Dip In Equity Markets Influencing Selling Of Refined Energy Products

Energy markets are limping into another weekend with modest selling to start Friday’s session as refined products continue to take cues from U.S. equity markets which are pointing lower again this morning.
Despite the early selling, ULSD futures are on pace for their first weekly increase of the past 5, earning back around 8 cents of the 35 cents they lost over the previous month.
If WTI can hold above $67.18 today it will mark the 2nd straight week of gains after 7 consecutive weekly losses. The net gain so far in the past 2 weeks is less than $1/barrel however, so it’s not exactly a resounding victory for the bulls.
RBOB futures have been holding above the 200 day moving average on the continuous chart for most of the week which sets up a test of the March high just below $2.25if they can continue to stay north of that support layer. If the March high is broken, there’s another 25 cents of upside potential on the charts, while a failure continues to suggest we could see sub $2 gasoline later this summer.
A new round of sanctions to try and squeeze Iran and block a Chinese refinery loophole got credit for some of the market’s strength the past couple of days, although with the swirling headlines of tariffs, sanctions, war and peace it’s pretty easy to just pick one that fits whichever way the market happens to be moving that day.
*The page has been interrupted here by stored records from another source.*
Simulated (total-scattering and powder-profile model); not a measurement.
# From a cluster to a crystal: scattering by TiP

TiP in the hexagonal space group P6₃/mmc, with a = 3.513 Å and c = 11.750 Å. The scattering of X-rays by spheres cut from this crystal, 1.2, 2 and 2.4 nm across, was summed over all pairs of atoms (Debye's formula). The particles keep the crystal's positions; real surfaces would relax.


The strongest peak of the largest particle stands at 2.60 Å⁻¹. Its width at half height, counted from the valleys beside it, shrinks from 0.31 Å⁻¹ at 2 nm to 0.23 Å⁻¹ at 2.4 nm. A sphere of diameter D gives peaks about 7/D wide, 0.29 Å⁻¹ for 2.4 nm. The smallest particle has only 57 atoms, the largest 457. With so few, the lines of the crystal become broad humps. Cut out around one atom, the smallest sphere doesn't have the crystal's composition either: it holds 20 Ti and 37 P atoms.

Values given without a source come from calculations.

OPEC announced a new plan Thursday for the countries that have overproduced their quotas (AKA cheated) to compensate via additional output reductions over the next 15 months. Iraq was the biggest offender who now promised to withhold an average of 120mb/day through June of next year, while Russia and Kazakhstan combined promised to withhold a similar amount. No word on what version of a “pinky swear” the cartel members used this time around to prevent them from continuing to cheat one another.
Numerous shippers along the Colonial pipeline have been protesting a new plan proposed in February that would change RVP requirements and eliminate fungible shipments of M and V grade products (87 and 93 octane conventional, non-ethanol) and replace them with segregated batches. The pipeline says these products have declined dramatically due to the renewable fuel standard and they complicate the logistics of moving gasoline products on the line. The protesters which now include just about every major oil company and shipper, suggest Colonial is trying to front run their customers by creating a monopoly on butane blending along their system rather than allowing that blending to be done at the origin points as has been done for decades. Colonial’s original filing and a sample of the protests are attached.
It’s clear that Colonial is expecting this issue to take a while to make it through the FERC protest process as they recently broke out their latest Product Loss Allowance price increase from the other parts of the tariff under protest so that their entire plan wouldn’t be delayed. One of Colonial’s arguments has been that the new policy will increase capacity on its main gasoline segment (Line 1) which is perpetually allocated, even though values to lease space on that line have been negative for most of the past year.